Each year, the GIWA Barley Council works with the barley supply chain in Western Australia to provide guidance to industry on the management of malt barley segregations in the bulk handling system.
Why Rationalise Malt Barley Varieties?
The WA barley industry supports the long-term aim of segregating up to two major malt varieties per port zone, with limited segregations on offer for minor, new or niche malt varieties. Segregating fewer malt varieties improves logistics (reducing storage and handling costs), makes segregation planning at a bin level easier and encourages more robust demand from the trade who are unwilling to risk buying small, unsaleable parcels. At the same time, it is vital to have a spread of varieties differing in their management and malt characteristics that allow the blending of processed malt to customer’s specifications and to spread agronomic risk. Treating malt barley crops with some chemicals may limit market access, as not all markets will have import tolerances equal to Australian tolerances. For example, opportunistic markets like Europe currently do not purchase barley with imazapyr residue nor barley with detectable levels of diquat herbicide. If they became regular and not opportunistic, such markets might require specific segregations.
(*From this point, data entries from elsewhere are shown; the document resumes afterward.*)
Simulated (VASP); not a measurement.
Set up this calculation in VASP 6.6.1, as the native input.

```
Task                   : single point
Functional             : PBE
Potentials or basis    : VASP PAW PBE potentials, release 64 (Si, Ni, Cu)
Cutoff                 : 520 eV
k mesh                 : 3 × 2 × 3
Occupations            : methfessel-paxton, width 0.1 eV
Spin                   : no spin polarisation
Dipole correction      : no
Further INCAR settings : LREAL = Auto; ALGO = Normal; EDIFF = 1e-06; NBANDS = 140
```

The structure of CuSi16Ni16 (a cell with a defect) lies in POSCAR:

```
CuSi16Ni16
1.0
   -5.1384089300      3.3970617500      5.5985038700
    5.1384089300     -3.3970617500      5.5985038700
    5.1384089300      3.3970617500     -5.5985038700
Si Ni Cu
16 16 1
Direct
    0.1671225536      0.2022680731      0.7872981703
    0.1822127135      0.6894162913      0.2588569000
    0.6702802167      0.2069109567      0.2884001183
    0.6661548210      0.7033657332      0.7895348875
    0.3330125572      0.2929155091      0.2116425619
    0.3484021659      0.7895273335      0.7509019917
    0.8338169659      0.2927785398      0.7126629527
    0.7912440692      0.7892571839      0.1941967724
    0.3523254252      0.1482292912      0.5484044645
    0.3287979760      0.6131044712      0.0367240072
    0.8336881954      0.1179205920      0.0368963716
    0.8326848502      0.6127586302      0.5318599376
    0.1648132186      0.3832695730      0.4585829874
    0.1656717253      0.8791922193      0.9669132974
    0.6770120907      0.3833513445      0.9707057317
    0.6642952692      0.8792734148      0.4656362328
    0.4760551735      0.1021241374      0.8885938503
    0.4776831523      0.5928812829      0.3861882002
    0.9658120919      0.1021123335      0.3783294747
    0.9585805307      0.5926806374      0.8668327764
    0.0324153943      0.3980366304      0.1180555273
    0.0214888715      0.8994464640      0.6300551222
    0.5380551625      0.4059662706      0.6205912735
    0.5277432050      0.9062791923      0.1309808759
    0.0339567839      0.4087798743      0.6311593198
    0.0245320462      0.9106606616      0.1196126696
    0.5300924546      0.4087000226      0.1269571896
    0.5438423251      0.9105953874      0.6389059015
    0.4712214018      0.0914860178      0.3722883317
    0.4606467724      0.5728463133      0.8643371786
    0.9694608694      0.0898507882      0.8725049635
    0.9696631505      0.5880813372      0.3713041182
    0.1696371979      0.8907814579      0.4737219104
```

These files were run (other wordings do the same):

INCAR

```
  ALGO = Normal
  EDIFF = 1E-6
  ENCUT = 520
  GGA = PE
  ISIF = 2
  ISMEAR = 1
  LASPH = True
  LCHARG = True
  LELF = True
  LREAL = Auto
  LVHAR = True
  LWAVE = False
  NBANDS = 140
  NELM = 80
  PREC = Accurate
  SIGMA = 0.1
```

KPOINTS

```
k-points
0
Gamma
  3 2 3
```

To achieve this, the GIWA Barley Council undertakes an annual round of consultation with barley breeders, researchers, growers, maltsters, brewers, traders and bulk handlers to review demand, supply and logistical considerations for WA grown malt barley. Recommendations for changes to malt barley variety receivals two harvests ahead are then drafted and presented for discussion at GIWA’s annual Barley Forum held in late July each year. The Barley Forum, which is open to all in the barley industry, discusses and ratifies proposed changes. Following this, the malt barley variety receival recommendations for two harvests in the future (or approximately 18 months out) are published online to provide guidance to industry.